Sunday, October 12, 2008

transformation of the mind

God’s ways and methods are incomprehensible to the natural mind. Perhaps the most difficult of all transformations is the transformation of the mind. Every inclination of the natural mind rebels against transformation.

The transformation from living from natural mind to being Christ-minded (I call it being God conscious) requires a great deal of submission to the ways of God. Walking in harmony with Him feels unnatural and dangerous to the natural mind. At the point of these feelings arising, we have a choice to make – will we subdue our feelings and trust that God knows what He is doing or will we take matters in our own hands in order to feel better?

When we decide to take matters in our own hands, we are choosing independence from God. To mask our desire for independence from God, we create a façade that looks godly. We sit in the place of God putting ourselves forth as God. In other words we live from the natural mind but call it God. In our own mind, our thought processes and actions are justified if we attach God to them.

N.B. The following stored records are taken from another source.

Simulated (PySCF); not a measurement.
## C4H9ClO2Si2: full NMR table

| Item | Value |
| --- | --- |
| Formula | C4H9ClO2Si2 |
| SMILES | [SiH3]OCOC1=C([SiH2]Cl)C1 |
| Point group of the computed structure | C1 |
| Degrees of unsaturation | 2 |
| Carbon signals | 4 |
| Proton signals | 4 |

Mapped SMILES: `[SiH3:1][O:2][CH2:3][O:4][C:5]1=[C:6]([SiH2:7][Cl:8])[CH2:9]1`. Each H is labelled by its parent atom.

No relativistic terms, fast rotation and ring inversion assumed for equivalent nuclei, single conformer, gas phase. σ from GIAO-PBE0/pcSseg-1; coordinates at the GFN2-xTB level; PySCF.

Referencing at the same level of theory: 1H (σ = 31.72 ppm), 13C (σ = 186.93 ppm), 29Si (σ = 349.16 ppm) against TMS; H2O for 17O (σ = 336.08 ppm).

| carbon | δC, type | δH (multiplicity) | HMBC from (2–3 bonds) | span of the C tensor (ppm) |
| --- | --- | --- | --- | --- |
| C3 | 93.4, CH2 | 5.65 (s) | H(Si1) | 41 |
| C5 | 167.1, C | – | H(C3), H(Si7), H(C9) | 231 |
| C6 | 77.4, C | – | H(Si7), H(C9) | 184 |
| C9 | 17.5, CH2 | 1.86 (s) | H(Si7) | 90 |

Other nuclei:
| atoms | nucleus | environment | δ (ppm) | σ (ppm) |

During a gathering of church leaders, there was debate over how to handle a situation. One of the leaders spoke rather emphatically the following words. “We can do things Glen’s way and wait for God to move or we can take care of it ourselves.” These words came from the natural mind, a mind that was unwilling to wait on God. The inclination of the natural mind is to forge ahead in action since God seems to be absent at the time. Scripture repeatedly tells the stories of people who took matters into their own hands and acted independently of God. Every one of those stories ends in disaster.

For me, the greatest transformation of my mind occurred, not on some mountaintop, but in a several periods that I call my valleys of the shadow of death. Even though I had been a pastor and a church planter, yet my mind was still primarily operating in a state of self-consciousness. God began to invite me to walk and live in a different way, not according to my thought patterns but according to His paradigms. For a time, I felt like He was my enemy as He targeted my natural mindsets. He took aim at what I had become as I had followed the dictates of the natural mind. However, Each time I have walked through one of the valley periods, I have emerged transformed.

As you enter your own valley of the shadow of death, allow the transformation of your mind by living according to the invitation of God. Resist the urge to take matters into your own hands. As you find yourself in the depths of despair, resist the urge to give up on God. When you finally feel like you cannot go on, look up, breakthrough is near. The entire journey through the valley of the shadow of death will transform your mind.